Recently a family member spent twenty days in a northeastern Ohio county jail. Upon his release, he phoned me, and was soon overcome by anguished sobs. We wept together.
I’d expected to feel pure joy at that moment. But, like him, I’d crossed through a portal I’d never wanted to enter, and the trauma couldn’t just be shaken off. I wonder now if it ever quite goes away: the intense vulnerability, the fear, the survivor guilt, the peculiar rage. Maybe it’s just what people live with once they have been personally touched by the “system.”
But why the rage? Hadn’t he deserved his sentence? After all, he could have gotten two months. Didn’t he need to be taught a lesson? Isn’t that what a smug letter writer in the Cincinnati Enquirer recently proclaimed: “do the crime, do the time?” So simple: what don’t you understand?
But the waves of rage that kept me awake during his incarceration were more unbearable than any I have ever known. Where did they come from? Whose were they? Who were they aimed at?
My family member lived in a pod of about thirty other guys. He was given three meals a day, a change of garb twice a week (no underwear), air-conditioning (set way too high), a thin mat for his steel bunk, one blanket, and flip-flops. To while away the hours, he could choose to watch t.v. (lots of cop shows), gamble at cards to win an extra lunch, pace the floor of the common room for exercise, or sleep all day.

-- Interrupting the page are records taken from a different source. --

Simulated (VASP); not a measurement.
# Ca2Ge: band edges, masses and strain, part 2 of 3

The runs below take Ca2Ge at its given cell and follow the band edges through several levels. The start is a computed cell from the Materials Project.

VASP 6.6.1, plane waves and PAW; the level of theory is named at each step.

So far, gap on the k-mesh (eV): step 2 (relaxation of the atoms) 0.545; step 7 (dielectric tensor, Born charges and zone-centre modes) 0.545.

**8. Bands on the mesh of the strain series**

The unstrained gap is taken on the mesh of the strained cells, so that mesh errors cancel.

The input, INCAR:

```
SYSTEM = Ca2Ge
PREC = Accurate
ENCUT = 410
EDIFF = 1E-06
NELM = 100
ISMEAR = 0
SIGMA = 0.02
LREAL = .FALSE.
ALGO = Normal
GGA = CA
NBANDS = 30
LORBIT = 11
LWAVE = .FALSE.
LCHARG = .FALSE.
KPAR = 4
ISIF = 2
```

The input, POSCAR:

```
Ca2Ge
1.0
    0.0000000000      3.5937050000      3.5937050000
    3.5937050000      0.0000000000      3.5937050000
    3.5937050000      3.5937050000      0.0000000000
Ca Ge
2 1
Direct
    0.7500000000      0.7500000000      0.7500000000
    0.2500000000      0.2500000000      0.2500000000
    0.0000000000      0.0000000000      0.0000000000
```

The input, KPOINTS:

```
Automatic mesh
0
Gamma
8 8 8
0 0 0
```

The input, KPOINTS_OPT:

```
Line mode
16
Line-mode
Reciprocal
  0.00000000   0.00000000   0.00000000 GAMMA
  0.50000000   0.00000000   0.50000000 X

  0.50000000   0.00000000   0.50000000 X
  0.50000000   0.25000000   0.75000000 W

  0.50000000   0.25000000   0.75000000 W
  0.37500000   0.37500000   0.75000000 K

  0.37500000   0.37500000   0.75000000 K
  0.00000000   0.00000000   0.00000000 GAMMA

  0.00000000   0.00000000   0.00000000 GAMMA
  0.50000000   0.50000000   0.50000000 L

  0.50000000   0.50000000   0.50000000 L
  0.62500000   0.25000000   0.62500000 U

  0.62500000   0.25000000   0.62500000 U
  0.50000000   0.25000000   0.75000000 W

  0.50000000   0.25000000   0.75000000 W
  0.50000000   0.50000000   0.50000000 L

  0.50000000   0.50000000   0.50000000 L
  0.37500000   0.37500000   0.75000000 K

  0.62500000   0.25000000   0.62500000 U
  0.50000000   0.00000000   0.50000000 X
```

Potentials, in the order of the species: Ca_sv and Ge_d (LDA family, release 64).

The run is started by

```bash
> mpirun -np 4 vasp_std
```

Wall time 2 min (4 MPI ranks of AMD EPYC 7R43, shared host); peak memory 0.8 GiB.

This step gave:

Too cold to sleep, he managed to barter two desserts for a pair of socks. After ten days, with a money order from home, he was able to purchase a pair of boxers at the commissary. He cupped his hands at the faucet whenever he needed a drink, since there were no drinks with meals. He was allowed two books, if sent direct from a bookstore. He got to make frequent phone calls home, since he had family willing to pay the exorbitant fees. At 5:00 a.m., for no particular reason, or certainly not a reason he was informed of (because no one was informed of anything) he and the others received breakfast in a bag, which they saved for later on. Then they attempted, with lights glaring, to go back to sleep till 7:00.
I know human beings often endure greater hardships, which sometimes they choose (as with soldiers) and sometimes are inflicted upon them by natural or man-made disasters. Occasionally, some are ennobled by the adversity.
But somehow the hardships of county jail felt to me custom-designed for building rage. I was stunned by the cute little deprivations, the petty indignities. Why no underwear? Why the neglecting to inform people ahead of time that they could bring money for the commissary? Why the long routine lockdowns where you were confined to your bunk? Why the short nights and endless days? Why just one hour of fresh air on Tuesdays and Fridays in a small courtyard, playing basketball in flip-flops with blistered feet?
Ignorant as I was of the rationale for all this, my gut churned with a dark explanation: making others squirm is just so satisfying. For everyone from county officials to high-school educated corrections officers, wielding power over those who are down-and-out works wonders.
It allows us to forget that we too could slip some day. We might have one too many drinks and plow into a human being on the highway, might get scared shitless and pull a trigger, might become slave to an addiction, all due to our own unfathomable wounds, combined, perhaps, with poverty, desperation, mental illness, racism, or plain, horrifying bad luck.
When we glibly cry, “Lock them up!” we have to bury all that we have learned about the fragility of the human psyche, the life-long effects of trauma and “Adverse Childhood Experiences.” We have to ignore how ineffectual punishment has been shown to be in transforming human beings, how it just mostly mows people down, strips them of hope, numbs or embitters them. Psychologically sophisticated parents do not whip their children and send them to bed without their supper. When they are in trouble, they seek help for them.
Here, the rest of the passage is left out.